Well, let me clarify once again that I don't personally support the death penalty for heresy. But no doubt Justinian was thinking of verses like this:
Then Elijah commanded them, “Seize the prophets of Baal. Don’t let anyone get away!” They seized them, and Elijah had them brought down to the Kishon Valley and slaughtered there. (1 Kings 18:40)
Justinian was a Christian Taliban, just like Calvin and Pope Leo. Evil men who killed other men for disagreeing with them on religious matters.
Elijah was commanding Jews under the Torah. We're not Jews. Justinian, Cauvin, Pope Leo, you and I are Christians, living under the law of Jesus.
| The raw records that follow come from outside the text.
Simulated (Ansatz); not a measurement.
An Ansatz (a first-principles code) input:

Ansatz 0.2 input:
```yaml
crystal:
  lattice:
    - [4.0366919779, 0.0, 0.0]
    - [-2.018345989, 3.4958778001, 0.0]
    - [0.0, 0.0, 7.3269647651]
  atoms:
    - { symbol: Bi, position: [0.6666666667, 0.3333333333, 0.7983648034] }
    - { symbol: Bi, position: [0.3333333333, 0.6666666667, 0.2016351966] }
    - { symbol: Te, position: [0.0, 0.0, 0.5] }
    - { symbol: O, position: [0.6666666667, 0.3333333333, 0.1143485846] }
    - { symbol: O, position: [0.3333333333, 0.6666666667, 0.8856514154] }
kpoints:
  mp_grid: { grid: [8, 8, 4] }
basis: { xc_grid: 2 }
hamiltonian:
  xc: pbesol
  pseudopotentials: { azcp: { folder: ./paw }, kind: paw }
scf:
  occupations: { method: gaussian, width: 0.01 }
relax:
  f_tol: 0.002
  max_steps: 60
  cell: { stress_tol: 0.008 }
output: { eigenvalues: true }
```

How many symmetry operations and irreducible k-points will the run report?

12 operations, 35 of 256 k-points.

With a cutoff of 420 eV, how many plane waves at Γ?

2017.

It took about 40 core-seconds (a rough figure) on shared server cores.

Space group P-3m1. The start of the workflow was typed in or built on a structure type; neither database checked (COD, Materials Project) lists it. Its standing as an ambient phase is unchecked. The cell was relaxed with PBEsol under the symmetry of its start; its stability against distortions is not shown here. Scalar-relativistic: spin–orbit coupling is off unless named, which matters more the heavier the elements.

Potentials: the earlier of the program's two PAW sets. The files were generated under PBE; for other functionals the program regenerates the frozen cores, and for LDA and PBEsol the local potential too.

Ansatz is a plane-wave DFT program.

Justinian could no more justify what he did under Jesus' law than you can. He was wrong, and BECAUSE he was wrong, he left a legacy of evil within the church and the mind of the West so deep that it ended up being the primary reason that Christianity has been demoted and sent off to the woodshed. BECAUSE the Christian Church very confidently went around killing heretics for 1400 years - from the late 300s until the 1800s - it became a legitimate object of disgust, such that when people seized control of their governments through popular revolutions, EVERYWHERE they did so they ripped any residual power out of the hands of the church. And they were right in doing so. The Church failed, because it would not renounce bloodshed to get its way. Remember, the reason that the formerly Christian East went over so rapidly to Islam was that the Christian East was still the Roman Empire, and despite being Christian, the Christian Romans would not give up the enslavement of their fellow Christians. They had all sorts of elaborate Christian defenses of a practice that cannot be defended under the law of Jesus. (So did the Confederates.)
When the Muslims swept in, they offered freedom from slavery to Christian masters for anybody who renounced Christianity for Islam. And thus Christianity swiftly lost half of its members in the East - because Christianity meant continuing to groan in the chains of slavery, to another Christian no less - and all of it justified legally by the established Catholic Church of the Byzantine Empire - while Islam meant freedom.
The Muslims of that time were closer to following the law of Jesus than the Byzantine Christians they conquered. Or the Confederates for that matter.
The law of Jesus has been around since the First Century and is very clear.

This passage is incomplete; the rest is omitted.